Bubble Trouble? - The Economic Debate Continues

Fed officials are making an effort to convince people that the current economic recovery is real and without significant risk.  In a speech in San Diego on January 3, Federal Reserve Chairman Alan Greenspan attributed the ability of the U.S. economy to absorb a sequence of shocks to “improved structural flexibility” brought about by globalization and an acceleration of productivity.  He also said in a self-congratulatory statement that “highly aggressive monetary ease was doubtless also a significant contributor to stability.”

On January 7, the International Monetary Fund (IMF) issued a report prepared by a team of IMF economists.  The report questioned the wisdom of the Bush administration’s tax cuts and warned that the large budget deficits pose “significant risks” for the U.S. and the rest of the world.  The IMF warned that the United States’ net financial obligations to the rest of the world could be equal to 40 percent of its total economy within a few years – “an unprecedented level of external debt for a large industrial country.”

On January 13, Chairman Greenspan countered the IMF’s warning with a speech before the Bundesbank in Berlin .  After acknowledging concerns about the U.S. imbalances, he said that “America’s capacity for raising cross-border debt…is evidently, in part, a function of globalization since the apparent increase in our debt-raising capacity appears to be related to the reduced cost and increasing reach of financial intermediation.”  Greenspan went on to say, “technological advance and the spread of global financial deregulation has fostered a broadening array of specialized financial products and institutions.  The associated increased layers of intermediation in our financial systems make it easier to diversify and manage risk, thereby facilitating an ever-rising ratio of both domestic liabilities and assets to GDP and gross external liabilities to trade.”  In his concluding remarks, Greenspan said, “Should globalization be allowed to proceed and thereby create an ever more flexible international financial system, history suggests that current imbalances will be defused with little disruption.”

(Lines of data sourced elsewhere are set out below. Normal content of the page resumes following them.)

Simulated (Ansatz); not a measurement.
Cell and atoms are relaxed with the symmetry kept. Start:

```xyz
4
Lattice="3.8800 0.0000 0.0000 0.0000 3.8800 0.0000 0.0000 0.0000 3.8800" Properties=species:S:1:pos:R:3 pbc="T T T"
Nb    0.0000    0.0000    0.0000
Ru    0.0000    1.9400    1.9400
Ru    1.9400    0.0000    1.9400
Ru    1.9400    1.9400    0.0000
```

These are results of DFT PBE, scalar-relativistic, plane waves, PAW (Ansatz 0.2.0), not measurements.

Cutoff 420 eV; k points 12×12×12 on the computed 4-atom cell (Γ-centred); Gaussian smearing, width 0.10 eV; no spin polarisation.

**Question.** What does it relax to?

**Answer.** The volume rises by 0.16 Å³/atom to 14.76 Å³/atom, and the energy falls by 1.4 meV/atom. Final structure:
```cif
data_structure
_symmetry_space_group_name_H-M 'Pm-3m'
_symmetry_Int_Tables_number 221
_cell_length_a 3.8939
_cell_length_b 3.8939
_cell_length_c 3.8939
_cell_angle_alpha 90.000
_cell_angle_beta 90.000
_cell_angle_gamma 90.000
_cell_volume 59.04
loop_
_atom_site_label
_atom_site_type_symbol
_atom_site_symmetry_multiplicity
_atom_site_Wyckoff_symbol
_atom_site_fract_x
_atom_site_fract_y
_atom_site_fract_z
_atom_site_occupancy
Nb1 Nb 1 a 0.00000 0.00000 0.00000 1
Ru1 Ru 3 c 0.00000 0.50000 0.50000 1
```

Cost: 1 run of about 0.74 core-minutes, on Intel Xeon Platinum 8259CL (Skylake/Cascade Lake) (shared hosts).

Stephen Roach, economist at Morgan Stanley, has a less sanguine view of the state of the economy.  He identifies some of the same secular trends to which Chairman Greenspan refers, but views them in a different light.  Roach believes that a new macro climate has emerged over the past decade as a result of the combined forces of low interest rates engineered by central banks, IT-enabled technological change, and a powerful global labor arbitrage.  As job creation and income generation in the high-wage US economy are impaired, asset markets have become the “ America ’s internally generated economic fuel – away from earned income toward the wealth effects derived from investments in stocks, bonds, and property.”

Evidence of Roach’s “global labor arbitrage” – offshore outsourcing in goods and services combined with internet-driven connectivity – is strong in the labor statistics.  During the final five months of 2003, nonfarm businesses added 278,000 new jobs.  Three industry segments that are relatively insulated from international competition – education, health care, and temporary staffing – accounted for 286,000 new jobs.  In the meantime, the number of jobs declined in manufacturing, retail trade, and financial and information services.  Roach estimates that if this economic recovery had followed the typical pattern, after 25 months, there would be 7.7 million more jobs in the U.S.

Roach doesn’t share Chairman Greenspan’s exuberance regarding the triumph of the new macroeconomic scheme:

Lost in the celebration are the costs of this recovery as manifested in the form of serious and ever-mounting structural imbalances — namely, a rock-bottom national saving rate, record levels of personal indebtedness, a massive budget deficit, and record current-account and trade gaps. These imbalances are very much an outgrowth of the new macro climate and the Fed’s post-bubble tactics. Asset-driven economies are biased toward increased debt and reduced income-based saving; lacking in domestic saving, the US has no choice other than to import surplus saving from abroad and run massive external deficits to attract that capital. Moreover, by keeping short-term interest rates low and signaling that it is inclined to do so for some time to come, the Fed’s post-equity-bubble damage control tactics have led to a series of additional asset bubbles — property, refis, bonds, and credit instruments. The image of the Fed as a “serial bubble blower” is not that farfetched after all.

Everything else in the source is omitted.